Thanks to Michele at the Bamboo Project for a great post that got me thinking more and more about thinking small.
I’ve just been having some thoughts about organization growth. If a nonprofit is not growing, it is considered to be stagnant. If it’s shrinking, it’s failing. A growing organization can serve a growing number of people. Moreover, the bigger the organization is, the more funding it has coming in, making it more stable. Bigger is therefore always better. So I’m led to believe.

It’s just that with any big operation, be it a government’s military, a University, or an organization, it turns into a complex machine. The inputs get farther and farther separated from the outputs as workers specialize; the grants and funding aspect in particular takes on a life of its own, and it builds up some serious momentum and stability to keep on going.

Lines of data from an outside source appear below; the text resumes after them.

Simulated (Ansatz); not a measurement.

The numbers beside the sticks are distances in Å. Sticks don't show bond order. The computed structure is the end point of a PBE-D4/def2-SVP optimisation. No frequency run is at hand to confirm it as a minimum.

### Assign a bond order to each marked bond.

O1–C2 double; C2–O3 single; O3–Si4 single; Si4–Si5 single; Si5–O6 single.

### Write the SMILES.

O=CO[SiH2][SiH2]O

To my eye, there are a few major weaknesses in this plan. The first is that a large operation is much more difficult to change quickly. The second is that the specialized workers easily lose sight of the big picture. The third is that more funders have more influence over what the organization does and how.
Maybe I’m a control freak. Maybe I’m young and foolishly impatient. Maybe I’m using a poor metaphor when I state that I would rather captain a skiff than a tanker. I know a tanker holds more people, but that’s another thing, and maybe the crux of it for me when I think about it: you notice if someone falls out of the skiff.